Tuesday, August 02, 2011

A Few Observations

One thing became very clear to me while we were all working our way towards the Denver Temple last Thursday night. Satan was raging. I felt it all day long. I felt like the temple was truly a sanctuary of safety for our family that night. I have only felt this one other time and that was just before Tessa's casket was closed during the family viewing. I could literally see and feel the battle between good and evil as it was being fought that day. It was frightening. I felt some similar things last week and it wasn't necessarily about Laila. I KNOW this one thing: Satan doesn't want families to be united. He doesn't want happiness to be found amongst families and he definitely doesn't want love to abound. He doesn't like families and he hates the strength that comes through a united front. Whatever we were supposed to accomplish, we did. We made it for that one event. We have to make sure we continue to make it as a united group full of faith in the gospel of Jesus Christ and united with love towards one another.
I read this article in the BYU paper today and it was alarming and further proof of what Satan is doing -- and at the moment it looks like he is winning in the world. It's a bit lengthy, but you need to know what's happening on the international front concerning the family.

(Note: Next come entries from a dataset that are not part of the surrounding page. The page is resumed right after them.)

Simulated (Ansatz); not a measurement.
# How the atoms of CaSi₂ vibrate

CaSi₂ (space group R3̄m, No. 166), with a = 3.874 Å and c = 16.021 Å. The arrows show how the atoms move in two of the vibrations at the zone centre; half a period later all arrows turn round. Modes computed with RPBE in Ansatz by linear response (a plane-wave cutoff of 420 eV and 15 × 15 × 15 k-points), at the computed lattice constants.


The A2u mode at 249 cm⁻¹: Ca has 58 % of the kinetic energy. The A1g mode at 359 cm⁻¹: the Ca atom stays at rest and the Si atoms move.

Students Encounter Opposition at UN Conference

By Scott Blickfeldt


Students from BYU recently faced some fierce debates head-on with the United Nations in New York City.
Four students from BYU and a student from Arizona State University attended a conference with the UN in New York City to represent United Families International on July 25 and 26. Many young people attended the conference to discuss issues facing the upcoming generation. Among the issues discussed was the sexual rights debate. Abortion and homosexual marriage were at the forefront of the debates, along with the idea that young people, including adolescents, should have no sexual restraints.
Faith Goimarac, a BYU student who attended the conference, said she was surprised sexual rights were the most important subject of debate among the youth at the conference.
“The whole thing was disturbing how much they thought that’s all there is to being a youth, that this is the most important right that they have and the most important thing to their future,” Goimarac said. “It was a little disgusting to me.”
Marcia Barlow, a BYU and Harvard alumna, led the team representing UFI. She said the sexual rights agenda being pushed by the U.N. is to allow the youth to freely exercise their sexuality as a human right as long as there is consent between participants. She said those who stand for decency and the traditional family are now viewed by the U.N. as being outside the mainstream of society.
“It [the U.N’s perspective] is very radical stuff,” Barlow said. “The interesting thing is that to the U.N., it is not perceived as being radical, it is perceived as being main stream. Anyone with traditional values or religious values in any fashion is viewed as an interloper and an obstructionist.”
Niels Wankier, another BYU student in attendance for the UFI, said participants had planned objectives heading into the debates. The plan was to create a document, as the U.N. usually does in its conferences, to describe their concerns with certain issues, in this case the family. The pro family side was hoping to have a fair chance to advocate their side in the creation of the document. Wankier said they did not get that chance.
“They kind of went ahead and made the document by themselves,” Wankier said. “We found out the day before the actual conference that the document was finished and that we wouldn’t be able to help influence the negotiating or the changing of that document.
Goimarac said the U.N. didn’t represent their side of the debate fairly.
“They were not very open-minded to our point of view,” Goimarac said. “They had premeditated responses to each of our arguments, and there was very little opportunity for us to speak up.”
Despite the heavy opposition to the pro-family point of view UFI was hoping to advocate, Barlow said the team advocating UFI did good simply by standing up for its side.
“Their mere presence met the objective,” Barlow said. “The opposition knew we were there, and we had a very articulate, well-put-together young people who could stand and said what needed to be said. The opposition knew that there were young people in the world who didn’t think like them, and still carried the understanding that marriage is between a man and a woman and that sexual orientation issues are not something that needs to be made a human right.”

1 comment:

Jaclyn M said...

I am a firm believe that the "signs of the times" are among us. Trials are become more common and much more difficult. WE are the minority. It is scary to see the grasp Satan has on soooo many people. I stumbled across your families blog a few months ago. I have to say that your strength and bond to one another has strengthened me! Thank You!